Speaking to reporters on the sidelines of a cabinet session in Tehran on Wednesday, Brigadier General Hatami highlighted Iran’s “progressing and perpetual” trend in the satellite industry.
The defense minister added that the Islamic Republic is able to put satellites in the 260-kilometer orbit.
Back on February 2, 2009, Iran successfully launched into orbit its first indigenous data-processing satellite, Omid (Hope).
As part of a comprehensive plan to develop its space program, Iran also successfully launched its second satellite, dubbed Rassad (Observation), into the earth’s orbit in June 2011. Rassad’s mission was to take images of the earth and transmit them along with telemetry information to ground stations.
The country’s third domestically-built Navid-e Elm-o Sanat (Harbinger of Science and Industry) satellite was sent into orbit in February 2012.
In January 2013, Iran sent a monkey into space aboard an indigenous bio-capsule code-named Pishgam (Pioneer).

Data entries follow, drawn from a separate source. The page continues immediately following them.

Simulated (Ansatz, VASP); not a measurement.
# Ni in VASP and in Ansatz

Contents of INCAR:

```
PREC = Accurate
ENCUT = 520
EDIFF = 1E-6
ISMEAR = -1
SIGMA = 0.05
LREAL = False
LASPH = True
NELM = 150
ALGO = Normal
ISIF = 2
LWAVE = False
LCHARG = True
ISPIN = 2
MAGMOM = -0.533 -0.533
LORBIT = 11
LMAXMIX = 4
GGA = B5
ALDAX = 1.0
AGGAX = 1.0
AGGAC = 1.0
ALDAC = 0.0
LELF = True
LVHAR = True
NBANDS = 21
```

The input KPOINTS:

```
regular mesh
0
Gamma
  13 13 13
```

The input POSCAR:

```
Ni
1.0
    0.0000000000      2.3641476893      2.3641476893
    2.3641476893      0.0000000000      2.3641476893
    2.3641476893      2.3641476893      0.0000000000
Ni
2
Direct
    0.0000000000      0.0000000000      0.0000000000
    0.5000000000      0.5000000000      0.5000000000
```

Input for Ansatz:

On Tuesday, Jan. 15, Iran launched a satellite, dubbed Payam, into space. The satellite, however, failed to reach the orbit in the final stage.
Although Payam and its carrier had gone through successful tests, the satellite failed to reach the required speed on detachment from the rocket in the third stage.
Officials say Iran still plans to launch another low Earth orbit satellite, Doosti (Friendship in Persian), in the near future.